2010 Spring Exhibitions and Projects: Group 2
CCS Bard Galleries
Beginning in February, the Center for Curatorial Studies at Bard College presents a series of 12 exhibitions and projects, curated by 14 second-year students, and including work by more than 40 leading and emerging contemporary artists at the CCS Bard Galleries and Library. Presented in two groups, these projects focus on diverse concepts and themes and represent an international body of artists working in a variety of mediums. These exhibitions are the culmination of the students’ work for the master’s degree.
Artist Heidrun Holzfeind, designer and artist Damon Rich, and writer Niko Vicario consider the legacy of modernist architecture, urban redevelopment, and self-determination in Newark, New Jersey, in an exhibition of new cross-disciplinary works produced on and around the 58-acre urban renewal site of Mies van der Rohe’s Colonnade and Pavilion Apartments.
The beginning: 18 installation shots, a press release, a gallery leaflet. These remainders of Making History, a 1999 CCS Bard thesis exhibition, are the backbone of Andrea van der Straeten’s unusual inquiry into a past show’s propositions. Her 2010 tweaked reinterpretation emerges out of conversations and collaborative research with the curator, who was eager to know and use what came before.
How to Begin? Envisioning the Impact of Guggenheim Abu Dhabi presents a collection of essays by artists, curators, and writers.
Second Coming is a collaboration that explores notions of absence, the phantasmagoric, and postcolonial subjectivities.
In Requires extra budget for lettuce, emerging conceptual artist Jacob Stewart-Halevy responds to Giovanni Anselmo’s early work in general and to the sculpture Untitled 1968 (Eating Structure), part of CCS Bard’s permanent collection, in particular.
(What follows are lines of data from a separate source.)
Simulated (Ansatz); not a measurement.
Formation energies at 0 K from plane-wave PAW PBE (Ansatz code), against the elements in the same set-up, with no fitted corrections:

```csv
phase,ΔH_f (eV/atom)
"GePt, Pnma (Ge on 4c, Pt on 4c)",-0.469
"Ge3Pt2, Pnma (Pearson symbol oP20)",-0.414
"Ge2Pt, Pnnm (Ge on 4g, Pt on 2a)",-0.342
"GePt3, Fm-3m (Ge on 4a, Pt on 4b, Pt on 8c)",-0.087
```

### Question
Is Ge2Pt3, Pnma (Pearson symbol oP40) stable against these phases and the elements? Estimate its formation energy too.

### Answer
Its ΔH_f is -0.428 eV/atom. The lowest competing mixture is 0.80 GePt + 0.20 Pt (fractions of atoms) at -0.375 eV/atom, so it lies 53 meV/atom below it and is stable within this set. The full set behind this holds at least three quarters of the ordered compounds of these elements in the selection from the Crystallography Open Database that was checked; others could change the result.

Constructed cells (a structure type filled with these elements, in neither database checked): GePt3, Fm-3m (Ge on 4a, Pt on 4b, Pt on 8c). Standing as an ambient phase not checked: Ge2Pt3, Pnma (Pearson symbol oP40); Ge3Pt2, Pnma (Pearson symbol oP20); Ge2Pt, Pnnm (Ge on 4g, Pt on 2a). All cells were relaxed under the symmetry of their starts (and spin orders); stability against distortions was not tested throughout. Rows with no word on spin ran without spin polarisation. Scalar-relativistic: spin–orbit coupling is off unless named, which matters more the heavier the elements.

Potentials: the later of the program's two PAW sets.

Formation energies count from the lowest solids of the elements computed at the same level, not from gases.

In October 2009 photographer Vandy Rattana traveled to those Cambodian provinces most severely bombed by the U.S military during the Vietnam War. The goal of this journey was to reopen dialogue with local villagers on this traumatic history and to document the scarred landscape as it exists today.
Marie Lorenz and Diana Stevenson will embark on a journey up the Hudson River in a small, homemade boat. Setting off in early April from an undisclosed location on the Bard College Campus, they will navigate the tides and currents of the Hudson as they travel upriver toward Troy, for however long it takes.